Hi,
I've just upgraded the cluster from 5.14 to 5.16, however none of the node managers will start. They give the error:
2018-12-04 13:26:15,283 DEBUG org.apache.hadoop.yarn.server.nodemanager.LinuxContainerExecutor: checkLinuxExecutorSetup: [/var/lib/yarn-ce/bin/container-executor, --checksetup]
2018-12-04 13:26:15,287 WARN org.apache.hadoop.yarn.server.nodemanager.LinuxContainerExecutor: Exit code from container executor initialization is : 24
ExitCodeException exitCode=24: Invalid conf file provided : /var/lib/yarn-ce/etc/hadoop/container-executor.cfg
at org.apache.hadoop.util.Shell.runCommand(Shell.java:604)
at org.apache.hadoop.util.Shell.run(Shell.java:507)
at org.apache.hadoop.util.Shell$ShellCommandExecutor.execute(Shell.java:789)
at org.apache.hadoop.yarn.server.nodemanager.LinuxContainerExecutor.init(LinuxContainerExecutor.java:193)
at org.apache.hadoop.yarn.server.nodemanager.NodeManager.serviceInit(NodeManager.java:267)
at org.apache.hadoop.service.AbstractService.init(AbstractService.java:163)
at org.apache.hadoop.yarn.server.nodemanager.NodeManager.initAndStartNodeManager(NodeManager.java:562)
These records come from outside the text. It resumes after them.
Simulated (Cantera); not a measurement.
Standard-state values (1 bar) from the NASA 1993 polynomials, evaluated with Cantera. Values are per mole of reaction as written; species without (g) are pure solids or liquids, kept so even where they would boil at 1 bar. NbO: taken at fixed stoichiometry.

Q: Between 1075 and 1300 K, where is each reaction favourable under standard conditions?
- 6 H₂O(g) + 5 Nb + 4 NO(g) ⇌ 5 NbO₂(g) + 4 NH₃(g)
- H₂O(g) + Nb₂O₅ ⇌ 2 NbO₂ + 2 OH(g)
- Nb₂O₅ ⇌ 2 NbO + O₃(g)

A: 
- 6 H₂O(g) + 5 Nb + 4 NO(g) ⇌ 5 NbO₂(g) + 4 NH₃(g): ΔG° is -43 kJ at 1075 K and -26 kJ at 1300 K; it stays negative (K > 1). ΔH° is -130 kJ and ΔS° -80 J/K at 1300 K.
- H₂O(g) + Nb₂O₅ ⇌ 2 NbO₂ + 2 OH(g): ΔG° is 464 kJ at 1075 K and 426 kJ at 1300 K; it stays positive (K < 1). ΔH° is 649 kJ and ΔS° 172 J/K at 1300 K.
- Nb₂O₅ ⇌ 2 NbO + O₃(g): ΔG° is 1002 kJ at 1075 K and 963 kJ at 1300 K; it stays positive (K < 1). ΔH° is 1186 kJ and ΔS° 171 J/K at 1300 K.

at org.apache.hadoop.yarn.server.nodemanager.NodeManager.main(NodeManager.java:609)
I've read various articles about permissions etc, none of which seem to work. The file /var/lib/yarn-ce/etc/hadoop/container-executor.cfg seems to be recreated every time I attempt to start the node manager. I know there was some bug fixes in 5.15 and 5.16 releating to this.
Any help would be greatly apprichated as the cluster is currently down.